A tree and a couple of clowns—does that seem a familiar starting point? But this is more explicit than Beckett. This pair are the endmen, the stereotypical jokers from the American Minstrel Show, who here are real black men trapped playing black men as fake as the fake tree of the scenery.
It is poet turned playwright Dave Harris’s metaphor for living in a world where the whites write the story but, before he goes on to reverse that, Rhashan Stone as Mr Tambo and Daniel Ward as Mr Jones first give us some remarkable clowning.
They work so well together, you would think they had long years of partnership, with impeccable timing and an easy rapport with the audience. You are laughing almost too much to take in the irony, as Tambo wants to be left to nap and Bones invents sad tales in the hope of getting alms from the audience before Tambo attempts the traditional oration—in his case a treatise on Race in America—and then, dragging the author out of the audience, make the discovery not only that they are real being fake in a minstrel show but a sudden source for real money.

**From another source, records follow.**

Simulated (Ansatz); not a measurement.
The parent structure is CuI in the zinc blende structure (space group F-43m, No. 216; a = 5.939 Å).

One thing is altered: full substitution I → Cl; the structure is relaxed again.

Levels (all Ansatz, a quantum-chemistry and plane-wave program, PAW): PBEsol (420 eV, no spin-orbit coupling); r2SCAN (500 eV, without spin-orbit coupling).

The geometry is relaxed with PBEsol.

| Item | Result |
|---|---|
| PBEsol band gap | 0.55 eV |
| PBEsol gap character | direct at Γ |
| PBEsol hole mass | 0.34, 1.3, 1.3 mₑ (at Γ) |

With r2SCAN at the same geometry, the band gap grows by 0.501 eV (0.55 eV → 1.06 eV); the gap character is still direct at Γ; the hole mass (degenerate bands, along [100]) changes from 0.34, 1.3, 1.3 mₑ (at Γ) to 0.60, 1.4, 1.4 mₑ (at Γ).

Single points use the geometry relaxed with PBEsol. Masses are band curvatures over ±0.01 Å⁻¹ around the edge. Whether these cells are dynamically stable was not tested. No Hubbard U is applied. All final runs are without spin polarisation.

Jumping ahead a few years to a soundtrack that suggests a car chase in an American crime movie, we find them well established as Grammy-winning rappers in concert. Now Stone and Ward offer a brilliant hip hop double act. Bones is still on about money, while Tambo has turned revolutionary: “A nigga was sleep / But now a nigga woke.” It is a bitter look at the commercialisation of black culture as well as an outburst.
In a set that is driven by the pulsing beat, with director Matthew Xia drawing on his other skills as DJ Excalibah, they declare war on America, but it is the music that whips up the audience enthusiasm. They went wild on the press night, but the sentiment perhaps only sinks in after the interval when, 400 years later, in a world without white folk, the long-living pair retell their history with the help of Jaron Lammens and Dru Cripps as a pair of lip-synching automatons.
Tambo and Bones seduces with clever comedy before exploding in an outcry that articulates the rage that built after the murder of George Floyd. Its three sections are stylistically totally different, but Matthew Xia establishes his actors in such a way that they give it unity and, not having a curtain call, they leave a fourth act to go on in your own mind.